Lot Essay
It is a rare occasion indeed when a vintage Patek Philippe wristwatch of such global importance is seen on the open market today. It can be said without exaggeration that the present pink gold reference 1518 would be a sensational centrepiece in any of the world's most important collections. It is always exciting when any reference 1518, one of the rarest and most significant of all Patek Philippe watches, is offered at auction and even more so when that watch is one of only 58 pieces that were made in pink gold and one of only 45 known publicly today. Of those 45 known surviving pink gold examples, the present watch is one of the finest preserved of all. Moreover, this spectacular perpetual calendar chronograph is one of only two publicly known pink gold reference 1518s with the days of the week and months calendar indications in Portuguese.
Patek Philippe itself regards the reference 1518 as one of the models that represent the true custodians of their heritage, indeed reference 1518, showcased here by this stunning pink gold second series watch is hard to beat as one of the all-time classics.
Outstandingly preserved, the case has not been overpolished and has developed the light patina of age to the gold that only comes from many years of careful storage. The exceptional condition is underlined by the case’s full proportions and still legible hallmarks to the outside of the upper right lug and the lower left side of the band. The most striking feature of this watch is however its astoundingly attractive dial. Virtually untouched, with only the smallest of blemishes, it is no surprise that the hard enamel signature and scales are as raised as to be expected, even the day and month windows impress by the pristineness of the black enamel text on white background.
By far one of the best and certainly most charismatic reference 1518 to be offered in public in recent years, the present specimen is certain to attract the undivided attention of collectors worldwide.
The Dial
Second series, Mark 2, made by Stern Frères on a silver plate base, with engraved enamelled short Patek Philippe, Genève signature, engraved sunken registers, matte silver ‘satiné-opalin’ surface finish, engraved-enamelled seconds scale, tachymeter scale, date and 30-minute register. The moon phase is artisan enamelled on a gold base plate. The ‘feuille’ hour and minutes hands are gold, the subsidiary seconds hand, chronograph and the register hand are made from flamed blued steel.
The Case
Made by Emile Vichet, one of the all-time best Geneva Master case makers and is punched with his mark of number 9 within a key. Of three-piece construction with snapped bezel and back. The crown is oversized on watches after 1949.
The Movement
Cal. 13’’’130 Q, rhodium plated brass, based on a valjoux 13’’’ ébauche, finished by Patek Philippe to the highest standards of the time, under dial modifications by the Victorin Piguet workshop in order to receive the perpetual calendar function, 23 jewels, monometallic balance with 8 adjustments, micrometric precision regulator.

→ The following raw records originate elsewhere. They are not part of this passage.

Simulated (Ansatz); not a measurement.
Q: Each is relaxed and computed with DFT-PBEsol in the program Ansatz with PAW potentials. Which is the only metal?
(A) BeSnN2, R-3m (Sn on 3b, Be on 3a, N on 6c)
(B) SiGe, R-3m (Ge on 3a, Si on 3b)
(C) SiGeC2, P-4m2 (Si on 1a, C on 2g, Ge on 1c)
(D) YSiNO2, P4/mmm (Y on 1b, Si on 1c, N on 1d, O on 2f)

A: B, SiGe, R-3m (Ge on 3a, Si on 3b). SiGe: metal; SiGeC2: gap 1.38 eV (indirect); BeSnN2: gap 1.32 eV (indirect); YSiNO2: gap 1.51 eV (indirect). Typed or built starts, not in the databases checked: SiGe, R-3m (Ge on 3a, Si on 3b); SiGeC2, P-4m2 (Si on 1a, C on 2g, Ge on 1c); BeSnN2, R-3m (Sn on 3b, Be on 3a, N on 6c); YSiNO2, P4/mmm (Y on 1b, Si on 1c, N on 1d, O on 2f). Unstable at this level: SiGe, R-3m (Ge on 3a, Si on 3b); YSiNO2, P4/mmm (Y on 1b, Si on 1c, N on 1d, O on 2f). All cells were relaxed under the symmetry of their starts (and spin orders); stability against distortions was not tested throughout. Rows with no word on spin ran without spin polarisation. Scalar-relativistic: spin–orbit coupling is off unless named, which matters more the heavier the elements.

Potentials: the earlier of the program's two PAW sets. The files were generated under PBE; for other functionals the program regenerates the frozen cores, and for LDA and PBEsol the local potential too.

Patek Philippe Perpetual Calendar Chronograph
The perpetual calendar chronograph wristwatch is more closely associated with Patek Philippe than perhaps any other model other than the Nautilus. Indeed, the story of the perpetual calendar chronograph wristwatch walks hand in hand with the history of Patek Philippe itself. Patek Philippe were the first company to produce perpetual calendar chronographs in series, an achievement that no other manufacturer could match for almost half a century. The perpetual calendar chronograph was in many ways the complication that re-established and confirmed for the second half of the 20th century Patek Philippe’s reputation as the greatest watch brand in the world. A reputation that is undimmed to the present day. These technically remarkable timepieces so closely linked to the fortunes of the company over the last 80 years, have become icons of ‘golden age’ mid-20th century design.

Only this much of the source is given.